If you’re looking to purchase a boxing bag for your martial arts training, you two have two options: a hanging heavy bag, or a freestanding bag. Both heavy bags and standings bags have their benefits. Deciding which bag will be best for your MMA, kickboxing, and boxing training will depend on your training goals, style, and resources.
Let’s break down the differences between heavy bags and freestanding bags — and the differences between heavy bag training and freestanding bag training — to help you make your decision.
What are heavy bags?
The heavy bag is a fundamental piece of training equipment in a number of combat sports and martial arts, including boxing, kickboxing, Muay Thai and, more recently, mixed martial arts. The exact size and shape of a heavy bag can vary between different martial arts. Muay Thai heavy bags, for example, are usually thinner and longer to support lower body striking. Boxing heavy bags, which are designed for punching, tend to be shorter and thicker. Generally, though, all heavy bags are densely stuffed cylindrical bags designed to withstand the wear and tear of punching and/or kicking from beginners and professional fighters alike. They can either be suspended from the ceiling or hung from specifically designed heavy bag stands.
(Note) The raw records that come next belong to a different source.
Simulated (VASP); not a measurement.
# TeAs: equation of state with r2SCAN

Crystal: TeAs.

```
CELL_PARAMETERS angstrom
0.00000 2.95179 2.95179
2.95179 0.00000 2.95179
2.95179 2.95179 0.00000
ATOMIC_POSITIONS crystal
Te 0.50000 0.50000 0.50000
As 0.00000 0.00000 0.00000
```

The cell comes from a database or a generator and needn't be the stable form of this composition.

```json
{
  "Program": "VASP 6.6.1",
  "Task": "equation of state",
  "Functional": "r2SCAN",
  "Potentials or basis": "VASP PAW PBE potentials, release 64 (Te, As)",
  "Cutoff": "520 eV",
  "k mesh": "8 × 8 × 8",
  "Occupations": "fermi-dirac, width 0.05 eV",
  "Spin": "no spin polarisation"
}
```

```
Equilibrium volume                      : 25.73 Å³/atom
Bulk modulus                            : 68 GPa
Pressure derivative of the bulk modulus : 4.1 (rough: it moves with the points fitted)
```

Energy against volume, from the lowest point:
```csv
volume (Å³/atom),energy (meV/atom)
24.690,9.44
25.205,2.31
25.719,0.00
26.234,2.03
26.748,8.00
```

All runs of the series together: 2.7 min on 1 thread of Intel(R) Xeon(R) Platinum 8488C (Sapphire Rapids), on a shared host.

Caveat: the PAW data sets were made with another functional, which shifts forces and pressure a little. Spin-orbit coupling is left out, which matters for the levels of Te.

What are freestanding bags?
Freestanding bags are training bags that are attached to a podium. Depending on the make, this base can be filled with sand or water to keep the bag anchored and prevent it from tipping during training. While the structure, shape, and function of freestanding bags makes them a little lighter and less dense than traditional heavy bags, they’re still very solid and durable. Freestanding bags can be used for cardio kickboxing, conditioning drills, and light technique training for boxing, kickboxing, and MMA.
Popular freestanding bags include the ProForce® Tower Free Standing Bag.
Heavy Bag Training
Heavy bags are extremely durable and their swinging design more accurately recreates the rhythm of fighting. This makes them an ideal training tool for competitive boxers and martial artists, as well as anyone who wants to develop their sparring skills and striking techniques. Heavy bags also can’t be knocked over no matter how hard you hit them, which makes them an excellent choice for anyone who wants to develop their punching and kicking power.
Heavy bag training is a key component of boxing and Muay Thai, and can also be used in kickboxing and mixed martial arts lessons. In a pinch, a heavy bag can also be placed on the floor for grappling and ground and pound drills. The best way to get familiar with heavy bag training is to learn in a class or private training session with a skilled coach. Once you know the basics of heavy bag training techniques and safety, though, you can also start to hit them on your own or with a partner.
Here’s an example of a heavy bag drill for Muay Thai training:
Freestanding Bag Training
Freestanding bags are convenient and don’t take up a lot of space. They also don’t require a strong ceiling or structure to hang your bag from. As long as you have a few square feet and some materials to fill the weighted base with, you can set up a heavy bag for yourself. This makes them a popular piece of training gear for small training facilities and home gyms. They’re also a great choice for anyone who wants to work on their conditioning and technique at their own pace from the privacy of their own home.
Freestanding bags are good for conditioning training and light technique work in a number of martial arts and combat sports including boxing, kickboxing, MMA, and Karate. They can also be used for cardio kickboxing workouts.
Here’s an example of a freestanding bag drill:
Heavy Bags vs Freestanding Bags
If you’re seriously training for competitive purposes — or considering a professional career in combat sports — you’ll probably want to focus on heavy bag training. If you’re building a home gym and you’re not one hundred percent sure your ceilings can handle the weight, you should definitely invest in a freestanding bag.
For everyone else, choosing between a heavy bag and a freestanding bag for your boxing and kickboxing training is more a matter of personal preference. Do you feel more comfortable hitting and kicking the heavy bag or the freestanding bag? What types of drills do you enjoy doing? What combination of martial arts gear and martial arts training keeps you motivated and inspired? That’s the one you should go with.
If you still can’t decide, you can also use both. Or train on heavy bags at the gym and supplement your training with freestanding bag drills at home.